The Washington Post announced on Tuesday that between 2,000 and 4,000 military trainers would be required for the growth of the Afghan army in the coming years. This estimate comes from Admiral Michael Mullen, chairman of the Joint Chiefs of Staff. According to the report, Mullen also suggested that additional troops would be needed in the short term to provide security while Afghan forces are being developed. This testimony was given before the Senate Armed Services Committee; a hearing that comes in the midst of heightened political debate and floundering support over US involvement in Afghanistan. President Obama has already ordered an additional 17,000 US combat troops and 4,000 trainers this year, which will bring the total number of American service members to 68,000 by the end of 2009. Mullen explained that executing the President’s strategy would require not only combat efforts but also the provision of security, government services, and rebuilding the economy. Mullen stated at the hearing, “You can’t do that from offshore and you can’t do that just by killing bad guys. You have to be there.”
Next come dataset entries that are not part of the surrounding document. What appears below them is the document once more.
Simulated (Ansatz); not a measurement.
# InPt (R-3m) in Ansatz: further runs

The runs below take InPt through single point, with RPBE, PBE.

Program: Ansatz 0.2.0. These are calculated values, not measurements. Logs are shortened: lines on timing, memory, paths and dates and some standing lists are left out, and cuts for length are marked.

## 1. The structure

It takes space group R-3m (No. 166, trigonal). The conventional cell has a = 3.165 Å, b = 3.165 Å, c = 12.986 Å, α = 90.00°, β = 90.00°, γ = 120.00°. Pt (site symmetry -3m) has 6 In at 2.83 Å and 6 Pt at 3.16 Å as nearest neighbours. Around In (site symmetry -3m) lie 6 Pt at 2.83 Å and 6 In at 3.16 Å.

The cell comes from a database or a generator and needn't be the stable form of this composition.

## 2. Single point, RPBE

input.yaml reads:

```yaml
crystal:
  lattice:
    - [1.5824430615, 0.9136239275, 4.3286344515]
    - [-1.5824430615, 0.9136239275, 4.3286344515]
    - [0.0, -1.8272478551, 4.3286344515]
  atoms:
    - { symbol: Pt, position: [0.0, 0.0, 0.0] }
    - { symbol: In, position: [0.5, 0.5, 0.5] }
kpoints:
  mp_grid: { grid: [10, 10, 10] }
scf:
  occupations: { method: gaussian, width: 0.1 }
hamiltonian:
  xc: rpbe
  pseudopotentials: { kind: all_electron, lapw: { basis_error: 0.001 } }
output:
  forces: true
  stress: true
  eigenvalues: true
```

The President’s strategy will require a high level of commitment from the US government and the American people. It is arguable that President Obama inherited the conflict but it is one that he sticks by. He is at a disadvantage however, coming in midway and rallying the sort of support he needs to raise troop levels. In her recent article “Examining Emotion as Discourse: Emotion Codes and Presidential Speeches Justifying War,” Donileen R. Loseka, examines how past Presidents – specifically President George W. Bush- used emotion inspiring rhetoric to construct a narrative that would garner them wide-ranging support for military endeavors. Loseke asks the question, “How can appeals to emotion be accomplished in mass audiences characterized by heterogeneity [i.e. the modern state]?” She identifies “emotion codes”- “sets of socially circulating ideas about which emotions are appropriate to feel when, where, and toward whom or what, as well as how emotions should be outwardly expressed” – through which she attempts to develop a model for empirically examining emotional meaning as social phenomena.
Using three speeches given by the former President George W. Bush immediately after September 11, 2001 as her example, Loseke dissects the rhetoric used to construct the melodrama she calls, “The Story of September 11.” She explains that while humans aren’t emotional robots, emotion is not a completely individual phenomenon. By constructing this melodrama, this universal discourse, the speaker can tap a variety of emotion codes to ensure the support of the listener. “Feelings give rise to thoughts because cognitive decisions can be influenced by anticipated emotions, stories with emotional angles capture cognitive attention quicker than do those with out such angles, there is a greater message responsiveness when audience members feel an emotional connection to the issue…” Loseke examines the way in one paragraph of one of President Bush’s speeches he could encourage fear, pride, and anger. She explains that in this way, the discourse holds something for everyone. In order to emotionally engage citizens in a heterogeneous audience, one must “cast a wide net” by deploying numerous emotion codes and appealing to many emotions.
Loseke concludes by explaining that as the state becomes increasingly modern and therefore increasingly heterogenious, it is important for a president to deploy only the most widely held and deeply embraced emotion codes if he wishes to persuade wide public support. If Loseke’s logic is to be followed, the goal of the Obama administration will be to construct a discourse around the war in Afghanistan that stirs emotion across America. The US population is largely disconnected from the conflict and if President Obama wishes to increase troop commitment he must find a way to connect Afghanistan with their most salient emotions.